Granted, that statement isn’t particularly “out there” considering that at his first-ever press conference he was unveiled as the illegitimate son of one of the greatest managers the world has seen.

On top of that, add the fact that he has not yet celebrated his 25th birthday.

And, of course, that he lifted the J-League title in his debut season.

Even then-young pretenders like Jose Mourinho, Andre Villas-Boas, Brian Clough, Bill Shankly, Graham Taylor or Eddie Howe managed to win a top-tier title in their debut season before the age of 30 – and for those who immediately look to mock the Japanese league as substandard, remind yourself of the fact that it is one of the stronger divisions in Asian football.

Wenger Jr led his Nagoya Grampus side to the title with games to spare last season, yet his achievements in his second season have been, incredibly, called into question as his side saw their title defence fade away as Kashima Antlers won the J1 by nine points.

Does leading a side to second place in the table constitute a failed season, given that Nagoya were shock winners the season before and not perennial title-challengers? It would be a harsh man to suggest the season was a failure – especially given that they won the Champions League and the Emperor’s Cup.

Wenger Jr actually did a treble of sorts last season – the Super Cup, taken far more seriously in Japan than the Community Shield in England, plus the top continental competition as well as lifting the prestigious main cup. Yet, some people in the media are suggesting that this young man was a one-season wonder. As Josefin Bjorkland from Guts Casino said, “Wenger made it clear that he wanted to win the J-League last season and punters backed him. He didn’t win it, so that is a failure no?”

How can this be the case?

Wenger Jr himself has already admitted that the 2021 season feels somewhat hollow, despite the trophy haul.

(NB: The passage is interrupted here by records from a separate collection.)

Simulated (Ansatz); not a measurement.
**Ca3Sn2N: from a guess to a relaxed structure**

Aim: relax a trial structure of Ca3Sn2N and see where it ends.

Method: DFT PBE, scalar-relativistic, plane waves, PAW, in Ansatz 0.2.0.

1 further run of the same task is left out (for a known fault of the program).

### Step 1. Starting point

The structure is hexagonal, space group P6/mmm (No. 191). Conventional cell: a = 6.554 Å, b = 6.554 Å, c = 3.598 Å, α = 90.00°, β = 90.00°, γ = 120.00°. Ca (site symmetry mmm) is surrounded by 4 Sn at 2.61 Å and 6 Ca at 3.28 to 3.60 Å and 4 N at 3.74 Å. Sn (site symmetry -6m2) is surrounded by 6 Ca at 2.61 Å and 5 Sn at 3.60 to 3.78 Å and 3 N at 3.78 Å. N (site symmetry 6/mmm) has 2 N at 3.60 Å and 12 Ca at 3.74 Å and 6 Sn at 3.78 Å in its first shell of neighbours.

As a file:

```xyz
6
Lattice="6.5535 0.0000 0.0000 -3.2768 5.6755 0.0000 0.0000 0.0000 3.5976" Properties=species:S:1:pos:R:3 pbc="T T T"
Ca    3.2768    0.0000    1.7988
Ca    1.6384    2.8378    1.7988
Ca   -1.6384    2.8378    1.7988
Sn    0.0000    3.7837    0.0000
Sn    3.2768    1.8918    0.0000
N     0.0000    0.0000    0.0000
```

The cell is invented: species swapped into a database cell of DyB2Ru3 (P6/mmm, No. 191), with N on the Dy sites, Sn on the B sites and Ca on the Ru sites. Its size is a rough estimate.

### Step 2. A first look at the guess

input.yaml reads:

The nine-point gap flatters Kashima Antlers, though it is unlikely to be remembered when the new season gets underway.

At one point, the Antlers led by 12 and Nagoya, free of Champions League commitments for a period of time, started clawing their way back into the race – to the point where had Nagoya won the September league clash they would have narrowed the gap to four points. The controversial 2-1 loss, with Antlers’ second goal not being ruled out by VAR despite clearly being offside, turned it back into a gap of ten.

Frustratingly for Wenger Jr, his team’s two-leg victory over their big rivals in the Champions League semi-final led to the Antlers losing three of their remaining seven league matches. Nagoya lost four of their seven – the title was there to be won, certainly an opportunity missed.

Yet, Wenger Jr’s men remained focussed on claiming the Champions League and enjoyed the end-of-season run out in the domestic cup, when the pressure was truly off.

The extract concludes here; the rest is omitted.